Silvia Rodriguez poses for a portrait on Saturday after winning best catrina at the Washington-Guerrero Foundation’s Día de los Muertos event at the Lynnwood Convention Center. (Olivia Vanni / The Herald)

Silvia Rodriguez poses for a portrait on Saturday after winning best catrina at the Washington-Guerrero Foundation’s Día de los Muertos event at the Lynnwood Convention Center. (Olivia Vanni / The Herald)

Día de los Muertos honors dearly departed family members

Event in Lynnwood draws many dressed as catrinas, or skeletons. More festivities slated this week.

LYNNWOOD — Every year when she lived in Mexico, on the first or second of November, Julieta Altamirano Crosby would go to the cemetery with her cousins.

They could eat there and reminisce about their departed family members for Día de los Muertos, or Day of the Dead.

Fast-forward to 2012 and her daughter, Daniela, was attending Olympic View Middle School in Mukilteo.

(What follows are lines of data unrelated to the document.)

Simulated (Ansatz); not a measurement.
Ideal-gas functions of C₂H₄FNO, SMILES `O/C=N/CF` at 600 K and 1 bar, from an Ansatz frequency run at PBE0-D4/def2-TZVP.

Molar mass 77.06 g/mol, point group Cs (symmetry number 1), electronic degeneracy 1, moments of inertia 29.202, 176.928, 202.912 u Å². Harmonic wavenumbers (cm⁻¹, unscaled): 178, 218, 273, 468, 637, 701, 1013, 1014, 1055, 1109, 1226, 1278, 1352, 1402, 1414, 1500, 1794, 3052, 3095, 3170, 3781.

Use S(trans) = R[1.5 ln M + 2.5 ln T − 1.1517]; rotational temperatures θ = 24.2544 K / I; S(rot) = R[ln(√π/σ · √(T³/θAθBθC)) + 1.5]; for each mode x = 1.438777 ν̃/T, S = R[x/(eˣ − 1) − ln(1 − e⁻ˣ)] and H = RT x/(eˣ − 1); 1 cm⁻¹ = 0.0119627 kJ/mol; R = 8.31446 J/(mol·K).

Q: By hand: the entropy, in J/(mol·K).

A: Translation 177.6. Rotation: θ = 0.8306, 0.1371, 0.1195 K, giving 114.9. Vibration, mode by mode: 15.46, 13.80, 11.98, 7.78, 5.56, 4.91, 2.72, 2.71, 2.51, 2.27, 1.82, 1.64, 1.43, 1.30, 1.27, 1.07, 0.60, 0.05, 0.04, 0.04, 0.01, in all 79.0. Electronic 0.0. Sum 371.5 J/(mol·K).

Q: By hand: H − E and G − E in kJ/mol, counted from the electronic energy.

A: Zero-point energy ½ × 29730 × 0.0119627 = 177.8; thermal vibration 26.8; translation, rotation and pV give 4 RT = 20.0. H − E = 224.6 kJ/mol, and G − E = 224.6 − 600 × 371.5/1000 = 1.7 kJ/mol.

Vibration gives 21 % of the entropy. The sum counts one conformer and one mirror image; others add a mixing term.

Altamirano Crosby volunteered there as the sort of liaison to the Latinx community. In that role, families of Mexican descent told her they wanted the school to host a Día de los Muertos event.

That was Altamirano Crosby’s first time hosting such a gathering.

Ten years later, she and Daniela helped organize a Día de los Muertos event Saturday at the Lynnwood Convention Center, drawing hundreds, some dressed as catrinas, or skeletons. The Washington-Guerrero Foundation sponsored the lively celebration featuring contests for calaveritas literarias, satirical poems honoring a late loved one, and catrinas.

Silvia Rodriguez won the contest Saturday for best catrina. Her dress was made only of recyclable materials, including a cardboard hat and paper marigolds. It took her three months to make. She said the point was to remind attendees about the importance of attacking climate change.

It was the first time Rodriguez participated in the Lynnwood celebration. She appreciated the opportunity to show kids of Mexican heritage the culture they may miss out on in the United States.

“This shows them their roots,” she said.

Locals set up ofrendas, or altars, around the convention center. One was for American veterans. Kamiak High School students set up another, said Altamirano Crosby. A lengthy community altar greeted attendees as they entered.

Alejandra Wood always sets up an ofrenda for her grandparents and others at her home in Lynnwood. This was her first time doing it in public.

The altars were adorned with items meaningful to those who passed away.

Wood’s had Pulparindo candies and Don Julio, in honor of a grandparent with a tequila distillery. There was a dog treat for her first pooch.

Altamirano Crosby, a Lynnwood City Council member, also has an ofrenda in her home every year.

“It’s sad, but we die when people forget,” she said. “We’re still alive when people remember.”

Lynnwood’s event is one of several celebrating Día de los Muertos in Snohomish County.

In Edmonds, the waterfront center is hosting an event Thursday from 6:30-8:30 p.m.

And in Everett, the community college’s diversity and equity center will celebrate in the Russell Day Gallery on Tuesday and Wednesday from 2-4 p.m.